The European Union’s landmark Markets in Crypto-Assets (MiCA) regulation has entered its strict enforcement phase following the formal expiration of its transitional grace period. Marking this legislative milestone, the European Securities and Markets Authority (ESMA) published its first post-deadline registry update, introducing 37 newly authorized Crypto-Asset Service Providers (CASPs) to the single market.
The high-profile expansion elevates the total number of compliant, fully regulated European crypto entities to 280, up significantly from the 243 firms listed prior to the June 30 deadline cutoff. Headlining this latest wave of institutional approvals is global banking giant Standard Chartered, alongside institutional digital asset prime brokerage FalconX, native crypto bank Sygnum Europe, and digital asset infrastructure group Ronin EM.
Furthermore, the separate registry tracking Euro-pegged Electronic Money Tokens (EMTs) expanded to include CACEIS, the dedicated asset-servicing banking subsidiary of Crédit Agricole and Santander.
Standard Chartered’s Dual-License European Beachhead
Standard Chartered’s regulatory inclusion on the centralized ESMA portal follows its successful dual-license acquisition via Luxembourg’s Commission de Surveillance du Secteur Financier (CSSF). The bank secured both its official CASP authorization under MiCA frameworks alongside an Electronic Money Institution (EMI) license.
The dual structure allows Standard Chartered to establish a heavily regulated operational base in Luxembourg. From this single point of origin, the bank can utilize MiCA’s unified passporting framework to systematically roll out institutional digital asset custody, trading collateral mirroring, and tokenized fiat treasury routing across all 27 EU member nations.
The European expansion complements Standard Chartered’s recent institutional crypto launches across regulatory corridors in Singapore, Hong Kong, and the United Arab Emirates.
Jurisdictional Breakdown: Cyprus Leads, Germany Dominates
The localized distribution of the 37 newly approved CASPs underscores a competitive struggle among member states vying to become Europe’s definitive digital asset hub.
Cyprus led the immediate post-deadline wave, with the Cyprus Securities and Exchange Commission (CySEC) onboarding 6 new companies to claim the highest individual share of the update. France, Italy, and Malta followed closely behind, registering 5 newly approved CASPs apiece.
Despite Cyprus capturing the fastest post-deadline pace, Germany’s Federal Financial Supervisory Authority (BaFin) retains its dominant lead as the premier regulatory enclave for digital assets in the EU. Germany commands a massive block of 58 total MiCA authorizations out of the 280 listed across the entire continent, signaling strong institutional alignment within Europe’s largest economy.

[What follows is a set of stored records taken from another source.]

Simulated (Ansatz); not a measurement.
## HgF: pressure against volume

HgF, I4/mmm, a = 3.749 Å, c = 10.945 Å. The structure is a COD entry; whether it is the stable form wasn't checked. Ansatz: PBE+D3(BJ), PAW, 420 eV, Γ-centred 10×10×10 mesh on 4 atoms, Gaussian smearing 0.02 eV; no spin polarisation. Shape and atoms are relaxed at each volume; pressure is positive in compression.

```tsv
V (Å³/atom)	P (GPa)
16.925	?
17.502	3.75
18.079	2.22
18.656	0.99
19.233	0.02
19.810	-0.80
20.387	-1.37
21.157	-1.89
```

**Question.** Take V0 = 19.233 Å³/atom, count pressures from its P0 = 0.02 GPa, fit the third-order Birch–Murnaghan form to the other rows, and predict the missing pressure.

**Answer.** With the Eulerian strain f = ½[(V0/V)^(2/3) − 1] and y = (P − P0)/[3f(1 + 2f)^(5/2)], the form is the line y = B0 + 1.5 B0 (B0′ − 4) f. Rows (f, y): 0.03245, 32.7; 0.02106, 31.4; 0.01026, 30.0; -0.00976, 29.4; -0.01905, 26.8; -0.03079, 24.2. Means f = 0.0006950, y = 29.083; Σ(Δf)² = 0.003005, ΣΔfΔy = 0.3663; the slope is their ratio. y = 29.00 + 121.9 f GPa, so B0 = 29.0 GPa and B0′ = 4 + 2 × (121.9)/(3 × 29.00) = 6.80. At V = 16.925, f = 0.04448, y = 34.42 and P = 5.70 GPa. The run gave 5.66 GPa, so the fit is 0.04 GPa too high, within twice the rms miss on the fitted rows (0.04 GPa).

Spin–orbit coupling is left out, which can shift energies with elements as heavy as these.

Structural Absences: Stablecoin Issuers in Limbo
While the CASP registries experienced substantial influxes of traditional and native crypto enterprises, other sectors of the MiCA architecture remained conspicuously stagnant.
ESMA’s updated records revealed zero additions or changes to the registry for Asset-Referenced Tokens (ARTs), the regulatory category governing asset-backed basket stablecoins, which continues to show no approved issuers. Concurrently, the centralized black-list database governing non-compliant offshore entities remained unchanged at 162 blacklisted firms.
This divergence highlights a clear market trend: while prime brokerages and traditional global banks are comfortably adapting to the CASP data standards, multi-asset stablecoin issuers face a much steeper structural, compliance, and capital hurdle to achieve compliance under the EU’s strict new parameters.